Learned counsel by placing reliance upon the decision in Collector of Central Excise, Hyderabad vs. M/s. Chemphar Drugs and Liniments, Hyderabad, reported in (1989) 2 SCC 127, M/s. Padmini Products vs. Collector of Central Excise, Bangalore, reported in AIR 1989 SC 2278 and Cosmic Dye Chemical vs. Collector of Central Excise, Bombay, reported in (1995) 6 SCC 117 submitted that unless it was shown that there was any intention to evade central excise duty, the extended period of limitation of five years would not become available for initiating such proceedings. The Commissioner as well as Tribunal failed to take into consideration this vital aspect and merely by holding that the appellant was guilty of suppression of facts proceeded to uphold the show cause notice. On this count it was submitted that the order passed by the Tribunal was liable to be set aside and the show cause notice was liable to be quashed.

6. Shri S.N. Bhattad, learned counsel for the respondent on the other hand submitted that the Tribunal was justified in relying upon the proviso to Section 11A(1) of the said Act. According to him, the Office of the Directorate General of Central Excise Intelligence had first recorded the statements of the Executive Engineer of the appellant and only after being satisfied that the central excise duty had not been paid despite liability in that regard, the proviso to Section 11A(1) of the said Act was relied upon and the extended period of limitation was invoked. It was an admitted position that though such excise duty was payable by the appellant, the said amounts were not paid. In fact, the appellant got itself registered only after service of the show cause notice. He referred to the relevant observations as made by the Commissioner as well as the Tribunal in the impugned orders while upholding the show cause notice. He, therefore, submitted that no interference was called for with the order passed by the Tribunal.

7. We have heard learned counsel for the parties at length and we have given due consideration to their respective submissions. The facts on record indicate that prior to 1996 the appellant was engaged in the manufacture of gates and hoists that were supplied to the Irrigation Department. By virtue of exemption Notification No.74/1993 dated 28.2.1993 the goods falling under the heading 73 and 84 of the Schedule were exempted from payment of central excise duty. On 1.4.1986 the Corporation came to be established and it is thereafter that the demand of central excise duty from 1997-1998 to 1999-2000 came to be raised by issuing show cause notice dated 30.3.2001. In the show cause notice it has been stated that the appellant suppressed the fact of manufacture and clearance of excisable goods with a view to evade payment of central excise duty. For this purpose the Directorate relied upon the statement of Executive Engineer, who stated about the procedure adopted by the appellant in this regard. In view of the fact that the appellant had not obtained necessary registration, the Directorate found it sufficient to invoke the proviso to Section 11A(1) of the said Act.
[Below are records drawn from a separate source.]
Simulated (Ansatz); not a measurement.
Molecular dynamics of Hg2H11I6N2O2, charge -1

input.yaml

8. The Hon’ble Supreme Court in M/s. Chemphar Drugs and Liniments, Hyderabad (supra) has held that besides mere inaction or failure on the part of the manufacturer or producer as regards deliberate withholding of information, there ought to be an intention to evade payment of duty. If the explanation furnished by the manufacturer or producer is found to be plausible there would be no justification in concluding that there was any intention to evade payment of duty. Similar view has been taken by the Hon’ble Supreme Court in M/s. Padmini Products (supra). In paragraph 12 thereof it has been observed as under :

As mentioned hereinbefore, mere failure or negligence on the part of the producer or manufacturer either for doubt as to whether licence was required to be taken out or where there was scope for doubt whether goods were dutiable or not would not attract Section 11-A of the Act. In the facts and circumstances of this case, there were materials, as indicated to suggest that there was scope for confusion and the appellants believing that the goods came within the purview of the concept of handicrafts and as such were exempt. If there was scope for such a belief or opinion, then failure either to take out a licence or to pay duty on that belief, when there was no contrary evidence that the producer or the manufacturer knew that these were excisable or required to be licenced, would not attract the penal provisions of Section 11A of the Act. If the facts are otherwise, then the position would be different.

No penalty if no wilful suppression of facts with intention of evading excise duty

9. This view has been reiterated by a larger Bench in Cosmic Dye Chemical (supra) while holding that mis-statement or suppression of facts must be wilful on the part of the manufacturer or producer. Mere suppression or mis-statement of facts if not wilful would not be a sufficient ground.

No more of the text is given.